Evaluation of the 2012 North Carolina Super Summer Meals Pilot

Monday, January 7, 2013

One in four children in North Carolina is now considered at risk of hunger or food insecurity, defined by the U.S. Department of Agriculture (USDA) as a lack of access to enough food for an active, healthy life and limited or uncertain availability of nutritionally adequate foods. Two years ago, Governor Bev Perdue announced her intention to bring the No Kid Hungry campaign, a rapidly growing initiative of the thirty-year-old national anti–childhood hunger nonprofit Share Our Strength, to North Carolina. Governor Perdue officially launched the state’s program, No Kid Hungry NC, in September of 2011.
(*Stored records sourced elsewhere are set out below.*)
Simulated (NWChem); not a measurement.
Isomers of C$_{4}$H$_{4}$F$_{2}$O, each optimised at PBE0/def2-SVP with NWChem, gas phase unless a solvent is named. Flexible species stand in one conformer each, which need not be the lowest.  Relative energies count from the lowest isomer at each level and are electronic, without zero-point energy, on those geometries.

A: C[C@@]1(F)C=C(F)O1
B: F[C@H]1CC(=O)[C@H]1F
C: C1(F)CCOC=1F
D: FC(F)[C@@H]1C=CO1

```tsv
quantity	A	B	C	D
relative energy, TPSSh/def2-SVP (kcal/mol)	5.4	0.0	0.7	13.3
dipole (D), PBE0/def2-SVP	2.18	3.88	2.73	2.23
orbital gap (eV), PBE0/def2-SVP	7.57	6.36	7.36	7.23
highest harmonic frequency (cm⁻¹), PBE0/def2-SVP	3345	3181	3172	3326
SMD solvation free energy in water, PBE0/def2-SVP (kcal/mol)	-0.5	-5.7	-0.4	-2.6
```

No Kid Hungry NC is a private–public partnership focused on expanding school breakfast and summer meal program participation. The organization’s role is to identify needs and barriers, locate resources to address those needs, and serve as a catalyst for local action. No Kid Hungry NC fulfills its role by forming key partnerships with other state and community leaders focused on children’s nutrition. Its first goal was to increase the program participation rate of children eligible for free and reduced-price breakfast. No Kid Hungry NC awarded at least fifty-two minigrants to North Carolina schools for breakfast program outreach efforts, and its staff provided support services to selected schools. The second phase of No Kid Hungry NC’s work, which is the subject of this evaluation, focused on increasing participation in summer meals programs.

Berner, Maureen, and Andrew George. "Evaluation of the 2012 North Carolina Super Summer Meals Pilot." Chapel Hill, N.C.: UNC School of Government, 2013.